Top2Vec icon indicating copy to clipboard operation
Top2Vec copied to clipboard

Exception throw on small corpus

Open behrica opened this issue 2 years ago • 3 comments

 model = Top2Vec(documents=newsgroups.data[1:100], speed="learn", min_count=1)

fails with

022-05-11 19:03:47,753 - top2vec - INFO - Finding topics
Traceback (most recent call last):
  File "<stdin>", line 1, in <module>
  File "/home/carsten/.conda/envs/top2vec-2/lib/python3.9/site-packages/top2vec/Top2Vec.py", line 684, in __init__
    self._create_topic_vectors(cluster.labels_)
  File "/home/carsten/.conda/envs/top2vec-2/lib/python3.9/site-packages/top2vec/Top2Vec.py", line 859, in _create_topic_vectors
    np.vstack([self.document_vectors[np.where(cluster_labels == label)[0]]
  File "<__array_function__ internals>", line 5, in vstack
  File "/home/carsten/.conda/envs/top2vec-2/lib/python3.9/site-packages/numpy/core/shape_base.py", line 283, in vstack
    return _nx.concatenate(arrs, 0)
  File "<__array_function__ internals>", line 5, in concatenate
ValueError: need at least one array to concatenate

I suppose, it's due to only finding a single topic or similar.

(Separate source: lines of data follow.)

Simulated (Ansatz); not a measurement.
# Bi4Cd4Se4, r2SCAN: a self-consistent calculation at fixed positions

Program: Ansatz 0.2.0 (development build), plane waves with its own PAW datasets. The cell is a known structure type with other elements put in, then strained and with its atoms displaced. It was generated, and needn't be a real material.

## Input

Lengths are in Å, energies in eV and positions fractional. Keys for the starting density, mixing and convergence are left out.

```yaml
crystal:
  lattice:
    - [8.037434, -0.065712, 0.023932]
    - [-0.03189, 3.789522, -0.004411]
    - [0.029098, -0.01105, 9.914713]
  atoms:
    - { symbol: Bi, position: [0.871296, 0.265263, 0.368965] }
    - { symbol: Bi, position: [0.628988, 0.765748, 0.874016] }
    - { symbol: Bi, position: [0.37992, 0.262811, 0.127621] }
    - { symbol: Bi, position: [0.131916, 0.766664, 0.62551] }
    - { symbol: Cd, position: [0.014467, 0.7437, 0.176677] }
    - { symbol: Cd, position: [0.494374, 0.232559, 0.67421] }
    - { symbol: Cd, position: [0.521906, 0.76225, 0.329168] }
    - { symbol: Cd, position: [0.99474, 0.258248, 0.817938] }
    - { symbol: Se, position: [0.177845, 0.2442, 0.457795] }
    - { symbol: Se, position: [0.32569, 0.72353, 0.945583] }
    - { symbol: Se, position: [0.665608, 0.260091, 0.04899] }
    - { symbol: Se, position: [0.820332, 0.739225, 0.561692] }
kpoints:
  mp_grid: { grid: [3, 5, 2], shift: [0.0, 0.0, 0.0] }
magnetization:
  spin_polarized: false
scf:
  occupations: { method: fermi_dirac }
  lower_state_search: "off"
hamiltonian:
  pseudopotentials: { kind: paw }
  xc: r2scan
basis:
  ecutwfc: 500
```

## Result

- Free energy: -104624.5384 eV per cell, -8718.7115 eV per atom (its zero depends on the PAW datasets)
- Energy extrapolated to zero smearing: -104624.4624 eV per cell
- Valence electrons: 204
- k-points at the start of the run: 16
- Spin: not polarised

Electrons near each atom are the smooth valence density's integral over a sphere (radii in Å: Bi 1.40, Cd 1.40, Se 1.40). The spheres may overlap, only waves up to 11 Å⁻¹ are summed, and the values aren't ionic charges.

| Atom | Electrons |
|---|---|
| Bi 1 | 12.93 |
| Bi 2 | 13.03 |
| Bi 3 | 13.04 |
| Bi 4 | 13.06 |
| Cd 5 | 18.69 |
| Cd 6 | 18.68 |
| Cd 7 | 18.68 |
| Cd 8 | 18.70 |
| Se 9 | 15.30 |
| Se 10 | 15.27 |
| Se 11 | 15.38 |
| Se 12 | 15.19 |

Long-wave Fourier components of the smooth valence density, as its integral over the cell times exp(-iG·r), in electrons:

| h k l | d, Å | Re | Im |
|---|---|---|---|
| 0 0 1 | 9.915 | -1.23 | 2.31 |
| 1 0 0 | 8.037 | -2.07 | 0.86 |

behrica avatar May 11 '22 17:05 behrica

Yes, you will need a larger dataset.

ddangelov avatar Nov 13 '22 21:11 ddangelov

Ok, but it would be nice not to crash. A "single topic" result is a valid result as well, in my view.

behrica avatar Nov 14 '22 18:11 behrica

Is there any documentation on why a minimum corpus size is needed or the quality of results as the corpus grows?

ClaytonSmith avatar Dec 04 '22 18:12 ClaytonSmith